Background Facts & Proceedings
In 2002, Wenger Construction performed some work for Anthony and
Kathleen Schwendinger to help construct wetlands on their property.
The
Schwendinger property is adjacent to property owned by David and Deborah
Simmering. While the construction project was proceeding, David Simmering
asked Aaron Wenger to dig a hole where there was a spring, so his cattle would
have a watering hole.1 Aaron Wenger testified he dug a hole about three feet
deep and five feet wide at a location indicated by David Simmering.
The
Simmerings paid twenty-five dollars to Wenger Construction for the work.
In 2004, Joseph and Linda Wenger, and Aaron Wenger entered into a
lease agreement with P & A Farms, Ltd., doing business as Crooked Creek
Shooting Preserve (Crooked Creek). On January 9, 2006, Joseph and Linda
Wenger filed suit against Crooked Creek and the Schwendingers claiming the
lease was voidable, and asked the court to cancel the lease.
Defendants filed a counterclaim, alleging Wengers “caused damage upon
Defendants’ real estate by excavating and digging holes and performing
bulldozing which was not authorized by Defendants.” Defendants claimed the
hole dug by Aaron Wenger was actually on the Schwendingers’ property.

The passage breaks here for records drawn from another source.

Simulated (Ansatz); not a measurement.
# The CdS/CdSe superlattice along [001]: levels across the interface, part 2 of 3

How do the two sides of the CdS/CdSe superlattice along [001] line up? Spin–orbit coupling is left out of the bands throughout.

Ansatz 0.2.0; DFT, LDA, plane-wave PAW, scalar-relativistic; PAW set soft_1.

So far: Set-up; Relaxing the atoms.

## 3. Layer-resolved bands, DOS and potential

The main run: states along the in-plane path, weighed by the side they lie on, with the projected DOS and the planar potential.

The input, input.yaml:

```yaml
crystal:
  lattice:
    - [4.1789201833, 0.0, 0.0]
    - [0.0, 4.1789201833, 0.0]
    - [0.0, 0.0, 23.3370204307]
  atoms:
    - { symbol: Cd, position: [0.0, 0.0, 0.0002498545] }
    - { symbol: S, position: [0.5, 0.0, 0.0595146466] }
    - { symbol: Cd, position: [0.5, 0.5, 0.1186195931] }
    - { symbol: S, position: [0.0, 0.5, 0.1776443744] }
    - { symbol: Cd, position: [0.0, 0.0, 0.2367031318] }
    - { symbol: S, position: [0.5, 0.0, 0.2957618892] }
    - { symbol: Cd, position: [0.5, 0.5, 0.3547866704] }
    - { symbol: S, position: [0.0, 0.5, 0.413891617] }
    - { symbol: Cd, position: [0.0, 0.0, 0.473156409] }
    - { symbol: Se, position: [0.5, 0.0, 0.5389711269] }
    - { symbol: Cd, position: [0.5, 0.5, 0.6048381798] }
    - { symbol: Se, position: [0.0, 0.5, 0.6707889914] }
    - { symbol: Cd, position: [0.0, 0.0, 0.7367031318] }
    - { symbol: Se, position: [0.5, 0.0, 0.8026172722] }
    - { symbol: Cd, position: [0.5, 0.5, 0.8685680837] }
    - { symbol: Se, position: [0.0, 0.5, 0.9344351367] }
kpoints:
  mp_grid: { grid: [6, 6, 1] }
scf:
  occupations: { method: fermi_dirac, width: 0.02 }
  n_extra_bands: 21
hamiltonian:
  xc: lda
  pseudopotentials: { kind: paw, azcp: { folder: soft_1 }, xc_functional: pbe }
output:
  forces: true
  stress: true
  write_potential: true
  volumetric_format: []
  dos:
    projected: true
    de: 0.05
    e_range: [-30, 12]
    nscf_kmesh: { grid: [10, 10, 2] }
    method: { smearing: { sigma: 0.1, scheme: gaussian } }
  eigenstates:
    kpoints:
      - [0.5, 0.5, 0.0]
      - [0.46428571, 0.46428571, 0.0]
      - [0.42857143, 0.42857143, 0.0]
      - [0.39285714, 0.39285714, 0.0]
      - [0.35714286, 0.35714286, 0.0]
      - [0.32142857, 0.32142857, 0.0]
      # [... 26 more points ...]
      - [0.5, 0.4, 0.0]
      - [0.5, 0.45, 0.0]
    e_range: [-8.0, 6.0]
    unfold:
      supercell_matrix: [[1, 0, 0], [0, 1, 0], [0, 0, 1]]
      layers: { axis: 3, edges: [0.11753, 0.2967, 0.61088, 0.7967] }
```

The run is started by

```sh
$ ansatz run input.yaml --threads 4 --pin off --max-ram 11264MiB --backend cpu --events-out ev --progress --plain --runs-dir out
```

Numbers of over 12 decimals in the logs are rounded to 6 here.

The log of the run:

Defendants presented evidence to show they spent about $2838 on consulting
work to determine how the hole could be fixed, and $11,050 having the hole
refilled with a sealant so water could not seep out.
1
There was testimony that the Schwendinger construction project blocked the
Simmerings’ access to a creek, and the Simmerings needed a new means to water their
cattle.
3
Testimony at the trial varied as to how big the hole had been before it was
filled in. David Simmering testified he guessed it was around six to seven feet
deep, and had quickly filled in with silt. John Townsend, who fixed the hole,
testified he dug down about twelve feet before he hit some resistance, and he
assumed that he was then down to original material. As noted above, Aaron
Wenger testified the hole he dug was about three feet deep and five feet wide.
There was also differing testimony about whether the hole was on the
Schwendingers’ property or on the Simmerings’ property. Michael Barker, of
MMS Consulting, testified his company conducted a survey and the hole was on
the Schwendingers’ property. David Simmering testified that based on a fence
that had been in place at least forty years, he believed the hole was on his
property. Deborah Simmering, who had experience in real estate, testified the
hole was on the Simmering side of the fence line.
The district court entered written findings of fact and conclusions of law.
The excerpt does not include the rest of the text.